4. From the start, I asked F to consider “what is the best for the children” as well as “what is ideal for him”. Of course, I was able to have this discussion with F because he acknowledged that his soon-to-be-ex-wife (“X”), was the mother of the children and he wanted the children to maintain contact with her. There were also practical considerations with 5 children of different age groups – e.g. how to handle all 5 children alone, and what activities can all 5 do together? After all, children are living beings with feelings and interests, and not just commodities that we can quantify.
5. Eventually, when we hit an impasse, F decided to “let go”. We agreed that if neither side gave-in, the only other option was to have the matter contested. F was of course concerned that his children would think that he did not fight for them, and we discussed how F could speak to his children. This was a turning point. In the weeks that followed, Children 2 and 3 refused to go home to X after staying with F despite F telling them to go back. Then, Children 4 and 5 insisted that they wanted to stay with F and turned up at F’s place with some clothes. At the next mediation, we came to an agreement.
6. In CASE 2, I represented the mother (“M”) who was a Singapore PR. When the marriage broke down, her husband (“X”) cut-off her finances and took an aggressive approach in the proceedings. Among X’s frequent accusations was that M refused to allow the child to see X’s parents and grandmother, as well as refusing to allow X to communicate with the child [*Note: X was based overseas]. M and I went out of our way to arrange for the child to speak to X. Problem is, the child being an adolescent, was going through a rebellious stage and refused to speak to X. M even pleaded with the child to speak to X, explaining how X would misunderstand and potentially make things difficult for her, but the child remained stubborn.
7. A Child Representative (“CR”) was appointed and interviewed the child. The child told the CR that M made him speak to X but he did not want to speak to X because he was “busy” with homework, etc. This was documented in the CR’s report. Seeing this, X softened his stance. The matter was eventually heard and decided mostly in M’s favour. The difference this made was restoration of some degree of trust. When X saw that he did not need to take an aggressive stance, his communication with M improved, consequently improving his relationship with the child. For example, knowing that the child liked Harry Potter books, X wanted to buy the whole series for him. But M advised him to buy book by book, so that he would have an “excuse” to bring the child out more times.
8. Both CASE 1 and CASE 2 show the importance of listening to the child(ren). Divorce proceedings are between the 2 ex-spouses, but the subject matter of Custody issues is the child(ren). What better starting point than to actually ask the child(ren) what they want. Of course, this has to be done in a mindful manner as child(ren) should never have to “choose” between either parent.
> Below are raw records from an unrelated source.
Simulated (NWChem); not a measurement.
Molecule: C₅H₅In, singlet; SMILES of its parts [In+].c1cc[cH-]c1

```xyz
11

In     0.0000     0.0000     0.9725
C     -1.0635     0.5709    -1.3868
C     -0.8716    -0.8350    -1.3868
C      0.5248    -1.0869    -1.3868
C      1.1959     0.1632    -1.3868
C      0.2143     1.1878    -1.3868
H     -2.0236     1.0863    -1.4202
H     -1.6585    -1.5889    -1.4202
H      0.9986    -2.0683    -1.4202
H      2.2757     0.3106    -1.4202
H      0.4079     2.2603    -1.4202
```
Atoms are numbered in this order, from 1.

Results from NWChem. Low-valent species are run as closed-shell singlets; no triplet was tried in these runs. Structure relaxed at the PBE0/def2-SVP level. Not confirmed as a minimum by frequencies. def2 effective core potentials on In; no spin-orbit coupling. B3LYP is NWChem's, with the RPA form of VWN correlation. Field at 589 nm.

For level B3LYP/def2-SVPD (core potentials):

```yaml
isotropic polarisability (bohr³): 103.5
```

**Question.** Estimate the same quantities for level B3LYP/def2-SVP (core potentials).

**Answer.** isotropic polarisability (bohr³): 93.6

9. Some cases do not present the opportunity to hear the voices of the children so easily. In CASE 1, the children readily voiced their views to their parents. However, in CASE 2, the father being abroad, did not have the opportunity to hear his child’s views until the CR was appointed. Personally, whenever there are conflicting accounts of what the children are telling each parent, I urge the Court to get counsellors to speak to the child(ren) of my clients. Ideally, I would want counsellors to speak to the child(ren) in ALL the matters that I handle. Of course, due to limited resources, my wish remains a wish.
B. Case 3 & 4: Not All Parents Love Their Children Equally
10. Unfortunately, this is a reality. In CASE 3, I represented the father (“F”). Based on F’s instructions, his soon-to-be-ex-spouse (“X”) had not been interested in the caregiving of the child. Of course, X’s official version of events told a different story. After some discussion with F, we were convinced that X thought of the child as a “burden” but was putting up a “fight” as a bargaining chip. I asked F a hard question, “If X wants money, how much are you willing to pay to secure care of your child? Put aside whether you think it is fair”. We made an offer and X agreed to give sole care and control of the child to F.
11. My client and I read the situation correctly and made a calculated decision. We are fortunate that this call turned out to be the right one. I also believe that the outcome was also in the child’s best interest. There was no reason to blindly stick to traditional views (e.g. that mothers are best in all situations), especially when the facts showed otherwise. The world has changed, and we cannot continue to cling on to archaic notions too religiously.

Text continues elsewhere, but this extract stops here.